For the first time ever, Snoopy, Charlie Brown and the rest of the gang we know and love from Charles Schulz's timeless "Peanuts" comic strip make their big-screen debut; like they've never been seen before in a CG-Animated Feature film in 3D. The film commemorates the 65th anniversary of the comic strip. Released date: November 6, 2015.

Never stop dreaming big.

I said, hey, that's what I like, I like about you
The way you do, what you do, how you do
I like about you

Hey, that's what I like, I like about you
The way you do, what you do, how you do
I like about you
I said hey...

From the imagination of Charles Schulz,
The movie event the world has been dreaming of comes to life.

BlueSky Studios. The Peanuts Movie, by Schulz.

Oops! Excuse me, sorry.
Charlie Brown. You blockhead!
Aah, good grief!

Dream Big. 2015 in 3D.

Hey, Snoopy!

Aah! Good grief!

DREAMING BIG= Having big dreams, important goals.
The verb STOP may be followed by -ing (like in this case) or full infinitive, but the meaning changes:
1- + infinitive (first you stop what you are doing and then you start something new)
- I was washing the dishes when the phone rang, so I stopped to answer the phone.
2- + -ing (you stop what you are doing)
- Oh, please, stop singing, I've got a headache!
So: Never stop dreaming big = You should always dream big (implying that you already are)

THE WAY YOU DO (etc)= he doesn't say "the way you do it", referring to some specific thing, but "the way you do" (with no direct object), so he is talking about everything she does; not just one thing, but everything (I like what you do = I like everything you do).

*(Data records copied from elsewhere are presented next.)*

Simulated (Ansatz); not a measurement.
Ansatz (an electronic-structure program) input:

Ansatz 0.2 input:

YOU BLOCKHEAD!= Lucy (Charlie's friend) very often uses this expression when Charlie makes a mistake. BLOCKHEAD is a colloquial word meaning stupid, silly. Putting YOU in front of an insult makes it more emphatic.

GOOD GRIEF= (old-fashioned) This is what Charlie Brown usually says when he makes a mistake or has a problem. It means "Oh my God!". The word GRIEF means: mental suffering, big emotional pain, big frustration or annoyance. In Charlie's mouth, the phrase "Good grief!" is often an expression of resignation.